In Antarctic ice, scientists have unearthed a mineral that is rarely found on Earth, but is abundant on Mars. It’s called jarosite and it consists of potassium, sulfate, and iron.

This yellow-brown mineral requires water and acid to form. At the moment, these conditions are difficult to find on the red planet, but after the Opportunity rover – also known as MER-B or MER-1, and nicknamed “Oppy”, first discovered jarosite in 2004, the mineral was found in several places on the planet. Scientists still don’t know how it was formed there in such large quantities. 

On Earth, jarosite is a rare mineral that is present in mining waste exposed to air and rain. Study author Giovanni Baccolo, a geologist at the University of Milan-Bicocca, and his colleagues never expected to find the mineral in Antarctica, he told Science.

However, by extracting a 1,600-meter-long ice core from the ground, they found traces of jarosite. They were smaller than grains of sand and buried deep in the ice. 

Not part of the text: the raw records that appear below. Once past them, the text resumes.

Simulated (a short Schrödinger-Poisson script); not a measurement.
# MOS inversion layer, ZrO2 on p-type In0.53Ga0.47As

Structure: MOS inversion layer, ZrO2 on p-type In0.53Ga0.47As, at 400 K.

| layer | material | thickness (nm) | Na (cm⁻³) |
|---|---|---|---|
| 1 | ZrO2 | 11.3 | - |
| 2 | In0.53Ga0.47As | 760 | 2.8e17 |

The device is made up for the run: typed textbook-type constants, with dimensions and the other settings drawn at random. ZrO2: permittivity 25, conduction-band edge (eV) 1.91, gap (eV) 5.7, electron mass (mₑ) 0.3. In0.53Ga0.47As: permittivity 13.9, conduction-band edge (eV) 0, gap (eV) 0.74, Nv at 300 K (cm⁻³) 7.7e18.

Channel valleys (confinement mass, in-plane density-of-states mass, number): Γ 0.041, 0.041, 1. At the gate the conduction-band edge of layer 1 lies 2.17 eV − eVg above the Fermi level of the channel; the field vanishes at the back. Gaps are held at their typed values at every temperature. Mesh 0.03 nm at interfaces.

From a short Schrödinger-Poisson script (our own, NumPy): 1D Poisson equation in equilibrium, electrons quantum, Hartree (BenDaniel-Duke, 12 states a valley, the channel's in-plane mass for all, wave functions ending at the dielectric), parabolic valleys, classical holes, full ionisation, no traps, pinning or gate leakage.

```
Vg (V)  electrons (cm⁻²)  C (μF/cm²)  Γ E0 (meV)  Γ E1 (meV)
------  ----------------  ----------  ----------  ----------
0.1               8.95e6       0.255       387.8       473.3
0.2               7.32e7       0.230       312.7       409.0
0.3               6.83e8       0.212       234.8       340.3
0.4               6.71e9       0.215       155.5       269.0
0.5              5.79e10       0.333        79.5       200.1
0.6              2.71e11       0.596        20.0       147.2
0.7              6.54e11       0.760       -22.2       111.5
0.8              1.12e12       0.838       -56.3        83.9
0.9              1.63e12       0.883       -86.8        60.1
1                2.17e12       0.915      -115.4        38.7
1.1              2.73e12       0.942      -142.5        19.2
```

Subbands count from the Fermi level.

After examining the particles with an electron microscope, the team deduced that jarosite had formed in muddy pockets within the ice. This finding suggests that the mineral formed in the same way on Mars, although on the red planet jarosite appears in meter-thick deposits and not as a few scattered grains, says Megan Elwood Madden, a geochemist at the University of Oklahoma ,who was not part of the study. 

These thick plates of jarosite may have formed on Mars because the planet has infinitely more dust than Antarctica and jarosite is formed from dust, Baccolo noted. 

“This is only the first step in relating the deep ice of Antarctica to the Martian environment,” he added.